The RSS of ‘nlsLM’ approach was possible with prior knowledge of the initial values of the parameters but generally i don’t know so when I use this approach my idea is to use the result of the nls2 helping to define starting values for parameters for nlsLM approach, the RSS obtained was 0.00429328 converging in 23 iterations. My additional code is:
mod <- nlsLM(theta_h ~ theta_r + (theta_s – theta_r)/(1 + (alpha*h)^n)^(1-1/n),
data = sample,
control = nls.lm.control(maxiter=200,options(warn=-1)),
start = coef(est),
trace = TRUE)
I got almost the same result but when I define my grid I'm sacrificing more CPU resources. This grid was generated by regular sequences of constraints of each parameters. Will there be another way to get initial values of quality and more efficiently? Thanks for your attention.
Cheers
I know from logistic models that you can obtain fairly good starting parameters by linearizing the function using log(f) or log(log(f)) and then using the slope of a linear regression of the logged data.
Cheers,
Andrej
I’m having a very hard time when i use this example data:
sample <- data.frame(h = c(60,102,337,683,1020,3060,5100,15300), theta_h = c(0.493,0.455,0.344,0.300,0.282,0.158,0.137,0.120))

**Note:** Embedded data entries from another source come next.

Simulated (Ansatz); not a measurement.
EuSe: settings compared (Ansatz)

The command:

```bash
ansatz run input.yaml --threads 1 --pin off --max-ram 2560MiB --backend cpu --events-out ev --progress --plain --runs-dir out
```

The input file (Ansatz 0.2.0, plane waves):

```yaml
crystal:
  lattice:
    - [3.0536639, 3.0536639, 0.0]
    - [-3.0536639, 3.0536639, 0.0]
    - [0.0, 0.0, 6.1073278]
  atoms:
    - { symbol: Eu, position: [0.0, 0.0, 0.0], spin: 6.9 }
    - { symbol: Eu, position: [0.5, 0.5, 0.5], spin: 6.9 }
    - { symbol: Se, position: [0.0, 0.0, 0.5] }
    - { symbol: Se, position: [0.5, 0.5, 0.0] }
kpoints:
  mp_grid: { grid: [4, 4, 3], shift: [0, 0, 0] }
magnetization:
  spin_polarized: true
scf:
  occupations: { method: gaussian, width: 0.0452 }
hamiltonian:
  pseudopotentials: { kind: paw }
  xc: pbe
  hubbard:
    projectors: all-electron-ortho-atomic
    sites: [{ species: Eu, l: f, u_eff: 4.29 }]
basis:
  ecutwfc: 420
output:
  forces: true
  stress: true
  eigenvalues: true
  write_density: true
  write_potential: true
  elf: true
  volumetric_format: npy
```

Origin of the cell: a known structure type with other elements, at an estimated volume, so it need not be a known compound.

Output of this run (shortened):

mod <- nlsLM(theta_h ~ theta_r + (theta_s – theta_r)/(1 + (alpha*h)^n)^(1-1/n),
data = sample,
control = nls.lm.control(maxiter=200,options(warn=-1)),
start = c(theta_r = 0.065, theta_s = 0.41, alpha = 0.075, n = 1.89),
trace = TRUE)
Error en nlsModel(formula, mf, start, wts) :
singular gradient matrix at initial parameter estimates
any idea what happened? any advice would be really really appreciated, thanks.
Hi Alvaro,
your theta_r seems to be far off the optimal starting value. If I set it to 1:
mod mod
Nonlinear regression model
model: theta_h ~ theta_r + (theta_s – theta_r)/(1 + (alpha * h)^n)^(1 – 1/n)
data: sample
theta_r theta_s alpha n
16.6720 0.8565 3.1954 0.9955
residual sum-of-squares: 0.004202
Cheers,
Andrej
Thank you. Seriously this packaged saved me a huge amount of work.
After 2 months of struggle, finally have found a solution. Thank you for this package
Hi and thanks in advance for this very useful indeed package. I have been trying to estimate simultaneously two parameters: w and a for each of a total of 40 subjects.
Although in most cases the algorithm returns sensible values there are a few exceptions. In those exceptions I noticed that the algorithm converges after more than on average iterations and returns non-realistic values for these parameter; typically higher than normal. I noticed also, that the improvement in terms of reduction in RSS is marginal. For example, if I was to stop after the 4th iteration I would get a rather sensible value for “a” (e.g. 1.5) and value of RSS=11.5. Iif I leave it converge (e.g. until the 31st iteration) however I get a small reduction in RSS (11.3 from 11.5) at a cost of an unreasonable value for “a”, (e.g. 64!).
What puzzles me even further is that when I check the standard errors, I notice a positive correlation between their size and the number of iterations. As if se accumulate over iterations. So for example, when I specify maxiter=4, I get a s.e=5 for “a” but when I specify maxiter=6, I get s.e=10. This happens despite RSS decrease. The same holds for w, so it’s not that there is a different allocation of errors, both se increase with more iterations.
Any thoughts as to why this happens?
Hi Orestis,
unfortunately nlsLM, as any NLS method, aims to minimize RSS and not the parameter s.e.’s… 😉
If you type vcov(your model), can you see that your both parameters have a high covariance (off-diagonal values)?
I often had this in asymmetric (5-parameter) sigmoidal models, where the asymmetry parameter has a high covariance to the slope parameter, and often the converged values were extremely unrealistic. The only way to avoid this is to set some reasonable bounds on the parameters, using the ‘lower’ and ‘upper’ arguments of nlsLM. However, in most of the cases if you set i.e. lower = c(-Inf, 10) and upper = c(Inf, 20) for w in [-Inf, Inf] and a in [10, 20] then the iteration will stop when a reaches either 10 or 20. At that point, it will have its lowest RSS of all values in the bounds, however not the minimal one over the complete parameter space. Can you define “sensible” boundary values?
Cheers,
Andrej
Hi Andrej and apologies for what appears to be (and is in fact) an extremely belated response. I have since found several ways to deal with this problem. Setting reasonable bounds is one of them. Thank you for your response.